"If You Don't Trust People You Know, It's Over."

On an NYU aid and development studies blog, this video of NYU Professor Leonard Wantchekon talking about a cultural challenge to development in the country where he grew up, Benin. As regular BB readers are probably sick of me mentioning in blog posts by now, I spent the last few weeks traveling and shooting video in that West African country.

So, in this clip from "What Would the Poor Say: Debates in Aid Evaluation," a recent conference held by NYU's Development Research Institute, Wantchekon talks about the lack of interpersonal trust within a community as a major challenge to economic development.

Communities in Benin where he has seen this phenomenon manifest most, he says, are the same communities where the highest amount of slave exportation took place from the 1600s to the 1900s -- villages and towns in the southern part of the country, where the huge slave ports once stood, and where massive numbers of (basically) war captives were sold into bondage. Wantchekon documents all of this in a research paper he co-authored with Nathan Nunn.

I realize the point in this video is to help aid workers think about how to quantify, define, and deal with this factor in development programs in Africa. But as I watched, I kept thinking about what this means in my own personal community back here in the US (and around the internet). How I and my friends and colleagues are, in many ways, really "banking" on that trust with each other to come up with creative ways to survive the economic crisis.

Video: "If You Don't Trust People You Know, It's Over."

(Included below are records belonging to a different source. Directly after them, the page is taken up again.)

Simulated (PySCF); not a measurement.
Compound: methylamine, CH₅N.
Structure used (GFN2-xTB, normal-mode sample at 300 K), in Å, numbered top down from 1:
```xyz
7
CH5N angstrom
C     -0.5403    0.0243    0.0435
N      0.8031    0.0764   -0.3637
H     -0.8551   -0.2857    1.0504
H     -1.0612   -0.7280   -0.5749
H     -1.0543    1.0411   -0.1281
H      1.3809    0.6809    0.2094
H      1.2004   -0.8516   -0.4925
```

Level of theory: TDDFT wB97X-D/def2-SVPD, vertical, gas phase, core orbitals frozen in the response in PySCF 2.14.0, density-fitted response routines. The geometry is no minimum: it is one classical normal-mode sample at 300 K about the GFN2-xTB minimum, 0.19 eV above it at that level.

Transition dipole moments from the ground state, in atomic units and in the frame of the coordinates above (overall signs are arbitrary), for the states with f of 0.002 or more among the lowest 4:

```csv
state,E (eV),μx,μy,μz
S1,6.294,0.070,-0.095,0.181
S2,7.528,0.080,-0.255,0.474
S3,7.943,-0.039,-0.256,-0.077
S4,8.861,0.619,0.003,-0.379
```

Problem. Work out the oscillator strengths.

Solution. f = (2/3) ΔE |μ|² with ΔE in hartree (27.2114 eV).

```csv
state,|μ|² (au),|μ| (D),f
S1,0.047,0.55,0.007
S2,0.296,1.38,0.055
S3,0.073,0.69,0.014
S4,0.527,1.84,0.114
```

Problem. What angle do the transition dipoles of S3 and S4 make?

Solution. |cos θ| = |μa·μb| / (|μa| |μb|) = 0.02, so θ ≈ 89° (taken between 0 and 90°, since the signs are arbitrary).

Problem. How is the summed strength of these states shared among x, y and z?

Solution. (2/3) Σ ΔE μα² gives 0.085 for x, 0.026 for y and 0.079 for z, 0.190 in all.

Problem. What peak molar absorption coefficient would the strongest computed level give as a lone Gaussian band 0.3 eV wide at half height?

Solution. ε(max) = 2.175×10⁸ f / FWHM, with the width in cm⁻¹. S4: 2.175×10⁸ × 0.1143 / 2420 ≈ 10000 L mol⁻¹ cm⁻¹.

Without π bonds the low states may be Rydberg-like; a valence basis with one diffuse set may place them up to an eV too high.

You should also watch another clip by Wantchekon at this conference about the "Real Costs of Funerals in Benin." Might sound tedious and weird but it's (at least to me) fascinating. According to Wantchekon, some 30% of the monthly income of many middle-class families in Benin is spent on funerals!

(NYU Aid Watch blog, Thanks, Hugo von Tilborg!)


  1. Xeni:
    I cannot speak for anybody else, but I think your posts on Benin are beautiful and insightful. They are exactly what I like: A window to alien realities and odd social mores, a tale of cultural fusion that has remained out of the mainstream, but that is starting to emerge.

    How will it blend with our global society?
    What memes are there for my own personal culture?
    How do my opinions have to change according to what you tell us? How does Benin proves right and wrong?

    I cannot travel, but I can try to read and understand.

    Thank you, Xeni. It is refreshing to see that people in weird places count.

  2. Community is about the only way for people to survive. All those angry white male stockpile survivalists ought to remember that fact. We could, here in the US, easily end up like some poor, chaotic African nation if give up on our shared responsibilities.

  3. @URSHREW:

    Aggregate outcomes for high trust communities are better than those for low trust ones, or noncommunities; but there are, unfortunately, plenty of circumstances where starkly antisocial means are quite advantageous in individual cases.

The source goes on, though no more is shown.